Start Data Analysis and summarize by Human Impact and Economic Impact…
# Begin analysis of the data
# Analysis on Human Impacts
stormDataHuman <- stormDataDT[,list(numEVTYPE = sum(EVTYPECLEAN),Fatalmean=mean(FATALITIES, na.rm=TRUE), Fatalsd=sd(FATALITIES,na.rm=TRUE), Fatalsum=sum(FATALITIES, na.rm=TRUE), InjuryMean=mean(INJURIES, na.rm=TRUE), Injurysd=sd(INJURIES, na.rm=TRUE), Injurysum=sum(INJURIES, na.rm=TRUE)), by=EVTYPECLEAN] # use EVTYPECLEAN to get aggregated Types
stormDataHuman$FatalandInjury <- stormDataHuman$Fatalsum + stormDataHuman$Injurysum
stormDataHumanSortFatal <- stormDataHuman[order(-Fatalsum)] # sort by fatalities in descending order
stormDataHumanSortInjury <- stormDataHuman[order(-Injurysum)] # sort by injuries in descending order
stormDataHumanSortFatalandInjury <- stormDataHuman[order(-FatalandInjury)]
# Analysis on Economic Impacts
# The economic data is captured in two columns. They are: PROPDMG "Property Damage" & CROPDMG "Crop Damage"
# The economic data needs to be converted into a common numeric format. Field PROPDMGEXP and CROPDMGEXP use the notation of K for thousands of $'s, M ofr millions, and B for Billions - need to convert these values via function
# not necessarily the fastest approach but it works. Missing how to handle numeric chars, +, - , and ? symbols per NOAA code book.
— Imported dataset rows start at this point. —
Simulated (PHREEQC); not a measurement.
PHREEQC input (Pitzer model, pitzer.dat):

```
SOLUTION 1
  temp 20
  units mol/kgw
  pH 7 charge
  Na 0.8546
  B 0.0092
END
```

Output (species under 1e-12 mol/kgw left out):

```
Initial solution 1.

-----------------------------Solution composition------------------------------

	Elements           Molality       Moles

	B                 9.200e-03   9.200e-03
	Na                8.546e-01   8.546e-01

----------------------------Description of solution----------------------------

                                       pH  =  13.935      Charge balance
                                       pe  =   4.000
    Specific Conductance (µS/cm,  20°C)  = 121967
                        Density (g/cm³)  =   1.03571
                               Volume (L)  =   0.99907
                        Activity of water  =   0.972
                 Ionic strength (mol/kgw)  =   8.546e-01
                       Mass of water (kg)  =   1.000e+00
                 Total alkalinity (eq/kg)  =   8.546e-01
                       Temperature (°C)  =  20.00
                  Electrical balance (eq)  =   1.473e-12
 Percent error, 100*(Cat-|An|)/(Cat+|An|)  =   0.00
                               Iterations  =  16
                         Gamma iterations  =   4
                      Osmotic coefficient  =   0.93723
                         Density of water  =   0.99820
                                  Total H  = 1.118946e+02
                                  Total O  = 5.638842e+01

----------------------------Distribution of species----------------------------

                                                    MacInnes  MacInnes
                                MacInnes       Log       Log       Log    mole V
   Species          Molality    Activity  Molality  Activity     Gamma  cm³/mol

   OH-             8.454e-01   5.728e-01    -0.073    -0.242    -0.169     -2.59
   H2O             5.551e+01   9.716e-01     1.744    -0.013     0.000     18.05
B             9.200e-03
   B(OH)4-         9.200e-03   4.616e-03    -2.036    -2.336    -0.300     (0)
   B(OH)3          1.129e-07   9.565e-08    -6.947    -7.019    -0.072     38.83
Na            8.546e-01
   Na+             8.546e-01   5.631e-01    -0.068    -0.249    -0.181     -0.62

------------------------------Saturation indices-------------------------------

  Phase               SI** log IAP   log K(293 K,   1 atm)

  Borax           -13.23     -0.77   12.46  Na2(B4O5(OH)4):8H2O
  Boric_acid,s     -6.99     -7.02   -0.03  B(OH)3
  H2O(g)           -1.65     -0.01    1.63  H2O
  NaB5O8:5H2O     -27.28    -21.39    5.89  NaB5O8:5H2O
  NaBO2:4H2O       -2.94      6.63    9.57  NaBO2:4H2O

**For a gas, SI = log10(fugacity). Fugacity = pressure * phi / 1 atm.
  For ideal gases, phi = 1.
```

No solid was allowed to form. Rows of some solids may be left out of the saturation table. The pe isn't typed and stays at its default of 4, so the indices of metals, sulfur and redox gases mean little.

convert2dollars <- function(amount, unit) {
unit <- tolower(unit)
damageCost <- amount * 1000 # (to be confirmed) assumes the figures are in k unless otherwise noted. +, - symbols are unclear
if(unit =="h") {return(amount * 1e2)}
if(unit =="k") {return(amount * 1e3)}
if(unit =="m") {return(amount * 1e6)}
if(unit =="b") {return(amount * 1e9)}
return(damageCost)
}
# this routine is slow relative to other approaches but it works. Replace in a future upgrade.
# Process the Property Damage numbers to be in whole dollars
stormDataDT$PROPDMGDOLLARS <- mapply(convert2dollars, as.numeric(stormDataDT$PROPDMG), as.character(stormDataDT$PROPDMGEXP))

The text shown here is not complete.